First off, if you don't already know, I live in a six story apartment building. The good news is that I am on the top floor. The bad news is people like to go on the roof. Normally this wouldn't bother me, but last night the post college 20 and 30 year old ex fraternity/sorority members who live in the Marina decided to RUN around on the roof. Again, not the worst thing in the world, but add in the fact that I was trying to sleep and San Francisco is known for having earthquakes...well suffice it to say it sounded like the building was coming down. Good times. At least they ended the midnight track meet on the roof about thirty minutes later.
So today a few of us headed up to the Legion of Honor to view the Annie Leibovitz photography exhibit. That is where the lovely Medusa looking glass sculpture shown above was on display. As my partners in crime pointed out, the piece looks like it would fit right in at the Bellagio in Las Vegas.
After the museum we made our way across the city for brunch at Aperto. In case you were wondering, this is not when I am going to talk about my milkshake.
Back to Aperto. Have you ever been at a restaurant with family or friends and when the food arrives everyone else's food looks way better than what you ordered? Ya that's what happened today. My friend and I decided to order French Toast and Banana Walnut Pancakes to share. The other members of our group wanted savory so they got an omelet and a pasta dish. Seriously this beautiful omelet shows up garnished with fruit, foccocia bread, and potatoes. The pasta dish was a full bowl. And then the the waitress brought my plate...two small pancakes with this withered sad looking banana laying on top. There was more plate than food. Then she brought the French Toast to my friend. It contained two small slices of French Toast cut into four pieces. Not impressive at all.

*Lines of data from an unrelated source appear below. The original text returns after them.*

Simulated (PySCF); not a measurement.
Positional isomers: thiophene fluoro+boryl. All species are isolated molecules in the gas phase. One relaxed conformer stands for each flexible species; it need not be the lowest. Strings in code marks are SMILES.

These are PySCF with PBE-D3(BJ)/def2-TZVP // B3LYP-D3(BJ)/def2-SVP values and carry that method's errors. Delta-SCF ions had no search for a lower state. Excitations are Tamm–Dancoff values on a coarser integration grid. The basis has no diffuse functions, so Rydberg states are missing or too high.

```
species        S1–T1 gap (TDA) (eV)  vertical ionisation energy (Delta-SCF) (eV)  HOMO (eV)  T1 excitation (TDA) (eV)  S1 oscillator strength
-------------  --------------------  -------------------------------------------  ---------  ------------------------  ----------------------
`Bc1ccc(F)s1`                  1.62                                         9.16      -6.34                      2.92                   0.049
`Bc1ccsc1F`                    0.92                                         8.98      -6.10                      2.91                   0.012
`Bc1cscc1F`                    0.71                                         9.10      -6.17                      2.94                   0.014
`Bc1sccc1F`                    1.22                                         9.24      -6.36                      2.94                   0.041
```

I tried not to show my disappointment in my meal choice as I didn't want to spoil the brunch for my friends. I found myself continually trying to sneak a peak at my friends amazing omelet extravaganza without being obvious. It was at that point that I realized my food sharing partner with her French Toast was also eyeing the omelet. I could no longer hold back my disappointment. "Do you feel we got jipped on this one?" I asked. "Yeah!" she said. I felt validated that we both made the wrong meal choice. This lead our brunch mate to offer us some of her omelet. I declined and decided to make sure that dinner would be amazing!
And now for the milkshake...
So, have you been to Carls Jr. lately? They have a new milkshake/malt made with Captain Crunch. Why I thought this would be a tasty treat I have no clue. I ordered up my Captain Crunch milkshake eagerly anticipating the pure joy and satisfaction I would get from this fine new delicacy. It only took one sip to decide...hmmm...I don't really like soggy Captain Crunch bits swirled into ice cream. My new found dislike of Captain Crunch milkshake did not stop me from finishing it. In fact as I was walking down the street in a semi sugar comatose state a homeless man yelled "Hey, where's my milkshake?" I almost yelled back, "Trust me it's not worth it."
On that note, I must say bye for now.